Preachers, teachers and students diligently studying the word to understand it and prepare lessons to teach it, and even people learning in order to do it, need to be on guard that they do not become experts in the Word without coming to know its Author. The difference is not known by some esoteric emotion, but discerned by analyzing Jesus' rebukes of the Pharisees.
One illustration that strikes particularly close to home, "Woe unto you, scribes and Pharisees, hypocrites! for you tithe mint and anise and cumin, and have left undone the weightier matters of the law, justice, and mercy, and faith: but these you ought to have done, and not to have left the other undone." (Matt 23:23). We blithely point out the necessity of being careful to do the small things and then often barely mention justice, mercy and faith. We must remember that the Pharisees could explain every nuance of the meanings of those words and cite every occurrence of each in the scriptures. They could preach sermons on each subject. But, Jesus says, they were not practicing what they knew.
The question is not whether, but where are we doing the same? We can preach sermons on pattern and the sin of varying from it, we can certify from clear citations all the "acts of worship" (in quotes because that phrase is used nowhere in scripture)—consider the following passages where men worshipped without or separate from any act: 1Sam 1:28, 12:20, 2Chron 7:3,20:18-30, 12:20). Are we then doing the right things diligently without being right?

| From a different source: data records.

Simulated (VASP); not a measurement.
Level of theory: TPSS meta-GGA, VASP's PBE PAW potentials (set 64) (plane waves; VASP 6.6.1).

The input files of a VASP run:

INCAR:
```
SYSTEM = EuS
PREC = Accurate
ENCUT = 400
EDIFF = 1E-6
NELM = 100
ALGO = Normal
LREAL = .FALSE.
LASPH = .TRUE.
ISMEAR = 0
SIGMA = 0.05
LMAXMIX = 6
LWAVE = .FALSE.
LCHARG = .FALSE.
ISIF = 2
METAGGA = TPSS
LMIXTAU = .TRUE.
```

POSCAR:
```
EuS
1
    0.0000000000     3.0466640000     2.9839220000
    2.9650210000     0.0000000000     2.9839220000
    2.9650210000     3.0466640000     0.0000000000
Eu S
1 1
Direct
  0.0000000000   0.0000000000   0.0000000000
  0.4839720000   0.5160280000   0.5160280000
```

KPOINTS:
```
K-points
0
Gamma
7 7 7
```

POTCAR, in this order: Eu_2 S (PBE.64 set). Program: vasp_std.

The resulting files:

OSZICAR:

I spent fifty years learning the Bible, preaching sermons, teaching classes, analyzing passages and realize that I knew much but often missed the point—just as the Pharisees. The Bible is not a message of do's and don'ts, it is a love letter from God. He says, "This is who I am and what I am, please like me." The commandments are designed to conform us to His character, to his revealed image.
The Pharisees prove that it is possible to know everything about God and not know God. Jesus warns us in the harshest terms not to fall into the same trap.
The purpose of all Bible study, preaching, and teaching should be to know God.
"Jesus answered, The first is, Hear, O Israel; The Lord our God, the Lord is one: and thou shalt love the Lord thy God with all thy heart, and with all thy soul, and with all thy mind, and with all thy strength. " (Mark 12:29-30).